A majority of mutual fund directors are independent members who are increasingly meeting without management and more often, according to data released Thursday by an industry trade organization.
The study by the Investment Company Institute found that in recent years the ratio of independent directors to total board members has “consistently exceeded” requirements of the Securities and Exchange Commission and the ICI’s recommendations.
Congress mandated in 1940 that at least 40% of fund directors have no ties to fund companies, but the SEC in 2001 called for a majority of directors to be independent. New rules set by the SEC in 2004 upped the requirement to 75%, including board chairmen, starting in January 2006. The ICI recommends that two-thirds of board members be independent.
The stricter SEC rules have not been implemented pending the outcome of a lawsuit filed by the U.S. Chamber of Commerce.
The survey showed that the average ratio of independent directors increased to 78% in 2004 from 71% ten years earlier. The average number of independent directors for each fund complex held steady at eight during that span.
The majority of board chairmen are not independent, however. The data showed that 43% of funds had an independent chairman in 2004, compared to 22% in 1996. Another 18% had an “independent lead director,” who served as the primary liaison between independent directors and fund companies. The ICI had recommended that boards name an independent lead director.
The study, conducted for the Independent Directors Council, an ICI affiliate, also found that 73% of boards met without fund company management in 2004, up from 58% in 2002 and 28% in 1998. The increase, the report said, came in response to the newest SEC rules, which require independent directors to meet sans management at least once each quarter, and to a 1999 ICI recommendation.
In addition, the study showed that while the majority of boards hold four regularly scheduled meetings annually, directors “quite often meet more frequently” than that. According to the data, 20% of boards scheduled five or six meetings each year in 2004, up from 5% ten years earlier, while the number holding seven or more meetings doubled to 6%.

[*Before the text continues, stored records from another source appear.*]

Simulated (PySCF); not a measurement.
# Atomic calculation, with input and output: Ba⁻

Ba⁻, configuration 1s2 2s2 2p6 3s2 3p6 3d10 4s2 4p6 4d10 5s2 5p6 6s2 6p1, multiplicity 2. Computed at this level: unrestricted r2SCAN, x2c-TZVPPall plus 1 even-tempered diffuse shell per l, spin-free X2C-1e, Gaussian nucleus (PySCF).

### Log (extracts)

Another finding of the study was that the number of fund companies requiring directors to own shares of the funds they oversee increased to 21% in 2004 from 6% in 1996. The number of complexes encouraging directors to be fund shareholders dipped to 32% in 2004 from a high of 37% in 2002, however.
Recently adopted SEC rules require fund directors to disclose their fund share ownership.
“In general, while individual fund boards may differ, as a group they have gravitated toward practices thought to best serve the interests of shareholders,” the ICI said.